In Harrisonville, Missouri, a fast-track solution was needed after one of its two aerobic digesters failed during the week of Thanksgiving in 2015. The city assessed all options based on its risk, schedule, environmental compliance and budgets and decided to repair the existing tank. By using design-build, the design and construction team worked as one with the city’s operations team, reducing the schedule by four to six months. Compared to a typical design-bid-build process, this approach provided a 6.25 percent cost savings to the owner.

Figure 1: Reasons for choosing Design-Build. Source: Water Design-Build Council — The Municipal Water and Wastewater Design-Build Handbook

Integration of the builder and designer at the start of the planning and design phase effectively allows the owner to leverage the experience and know-how of the entire team. When an owner can fully understand the cost and schedule impacts of each planning and design decision, necessary adjustments can be made for optimum value.

Another advantage of design-build is that it provides an owner with cost certainty much earlier in the process than design-bid-build. With design-build comes a transparent fixed price, or guaranteed maximum price (GMP), typically at the 30- to 60-percent design stage. This allows the team to tailor the project scope to meet the community’s budget and schedule expectations, also providing upfront information for the owner to make confident and informed decisions regarding budgeting, project financing, and public education on potential cost and rate impacts. According to the Design-Build Institute of America (DBIA), change orders and disputes are rare as well.

While design-build significantly can reduce overall project cost, the UNLV study also revealed that lower cost was not the driving factor behind a decision to embrace this delivery method. Rather, the study showed schedule enhancement, early price certainty, enhanced quality, and fewer change orders and claims outweighed lower cost in the decision-making process.

Design-build spans the entire project delivery cycle, driving integration, collaboration and innovation from the beginning. This process allows a team to identify and remove potential roadblocks early to significantly reduce a project’s timeline and cost.

Figure 2: Time and cost savings of design-build compared to the conventional design-bid-build model.

This delivery approach has improved results in the construction industry. In a study conducted by Penn State University that evaluated the effectiveness of multiple delivery systems, it found that design-build outperformed design-bid-build in every category. The study also found design-build had:

  • 12.5% shorter construction duration
  • 33.5% shorter total delivery cycle
  • 6.1% lower construction costs

Despite the advantages of design-build, some public owners hesitate to embrace the model, fearing loss of control, a need for transparency and procurement hurdles. But owners who have experience in design-build universally agree that the integration of owner, designer and builder at the beginning enhances an owner’s ability to select subcontractors, equipment suppliers and materials based on cost and non-cost factors. This opportunity creates a value-based decision-making process, balancing capital, risk and life cycle cost rather than a cost only-based process.

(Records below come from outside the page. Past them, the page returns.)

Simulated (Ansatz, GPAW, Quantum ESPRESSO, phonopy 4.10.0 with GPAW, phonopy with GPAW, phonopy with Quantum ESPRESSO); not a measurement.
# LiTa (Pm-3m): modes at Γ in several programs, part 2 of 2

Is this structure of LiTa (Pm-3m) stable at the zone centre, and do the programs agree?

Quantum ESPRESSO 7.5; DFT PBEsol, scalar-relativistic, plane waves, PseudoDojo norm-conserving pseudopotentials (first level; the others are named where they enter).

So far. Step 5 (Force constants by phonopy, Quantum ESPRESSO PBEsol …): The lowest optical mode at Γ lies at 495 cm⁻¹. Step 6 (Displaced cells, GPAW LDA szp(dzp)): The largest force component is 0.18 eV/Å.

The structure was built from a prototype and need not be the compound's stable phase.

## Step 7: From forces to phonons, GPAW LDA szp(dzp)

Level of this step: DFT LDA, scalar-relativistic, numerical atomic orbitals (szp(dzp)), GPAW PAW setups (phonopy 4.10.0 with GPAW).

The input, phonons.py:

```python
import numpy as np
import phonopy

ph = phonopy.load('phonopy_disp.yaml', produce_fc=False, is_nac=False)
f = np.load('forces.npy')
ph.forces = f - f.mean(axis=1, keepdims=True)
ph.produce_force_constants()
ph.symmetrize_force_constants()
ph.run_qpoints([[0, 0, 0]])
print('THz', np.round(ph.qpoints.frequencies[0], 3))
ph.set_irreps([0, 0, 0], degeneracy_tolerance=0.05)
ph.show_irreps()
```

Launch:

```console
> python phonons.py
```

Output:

Trust and transparency is built through “open book” price development, where the entire team has access to competitive pricing from subcontractors and suppliers. The entire delivery team — in a collaborative effort — then selects and “buys out” the project after considering cost, quality, experience, past performance and other factors that the team deems important. This process places value front and center to achieve not only lower capital cost but also lower life cycle cost.

 
The 500,000-gallon-per-day Big Bull Creek Wastewater Treatment Facility improved sewer reliability for two cities in Kansas.

With all its listed benefits, design-build is a proven model for success. That’s why our firm has adopted this approach for the past 20 years on more than 60 design-build water and wastewater projects — totaling more than $600 million — and followed this proven process to create our four-story, 310,000-square-foot expansion building that was unveiled in May 2016 at our world headquarters.

Conclusion

The design-build approach has been found to reduce construction time. It is well-suited for projects with schedule constraints or those that are complex in nature. Because of its unique pricing process, it’s also a strategy many owners turn to if they need cost certainty early in the project delivery cycle.

For owners to fully reap the benefits of this delivery method, team collaboration must be present. When the owner, designer and contractor work together, the end result is likely to surpass all expectations.